Coding Agents with Environment Interaction: A Theoretical Perspective
This work provides a theoretical foundation for understanding and improving coding agents' interaction with execution environments, which is significant for researchers and developers working on automated software development.
This paper theoretically investigates the environment-interaction strategies of coding agents, focusing on code selection and generation conditioned on feedback. It proves that fuzzy functional similarity estimators strictly dominate functional equivalence in signal-to-noise ratio for code selection and derives a novel regret bound for backprompting, showing its effectiveness is limited by task description ambiguity.

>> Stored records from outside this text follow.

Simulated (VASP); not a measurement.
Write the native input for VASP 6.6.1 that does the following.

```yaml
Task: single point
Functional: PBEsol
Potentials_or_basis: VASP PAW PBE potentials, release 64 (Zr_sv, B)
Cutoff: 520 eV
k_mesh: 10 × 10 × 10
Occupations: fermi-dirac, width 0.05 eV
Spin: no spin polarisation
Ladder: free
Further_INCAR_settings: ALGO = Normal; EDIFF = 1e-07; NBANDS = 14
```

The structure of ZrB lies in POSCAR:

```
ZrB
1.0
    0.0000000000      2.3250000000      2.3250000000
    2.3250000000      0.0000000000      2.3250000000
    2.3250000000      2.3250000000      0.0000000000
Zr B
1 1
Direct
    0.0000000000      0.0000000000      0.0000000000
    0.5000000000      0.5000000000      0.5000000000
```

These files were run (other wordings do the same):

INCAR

Coding agents are increasingly utilized in test-driven software development, yet the theoretical mechanisms behind their environment-interaction strategies remain underexplored. We provide a probabilistic framework for two dominant paradigms: code selection after generation using the execution environment, and code generation conditioned on environment feedback. First, we formalize several well-established selection heuristics as environment-aware estimators of code correctness. We theoretically prove that estimators based on fuzzy functional similarity add an inductive bias and strictly dominate estimators based on functional equivalence in terms of signal-to-noise ratio. Second, we frame backprompting as an in-context approximation of Thompson sampling. We derive a novel regret bound for reward functions with unobservable components, theoretically explaining why the effectiveness of backprompting is limited by the ambiguity of the informal task description (an irreducible regret). Using three state-of-the-art open weight models, we corroborate these findings across BigCodeBenchHard, LeetCodeDataset, and QiskitHumanEvalSim. Our formalization also suggests how to improve task descriptions effectively, leading to a new benchmark, QiskitHumanEvalSimX.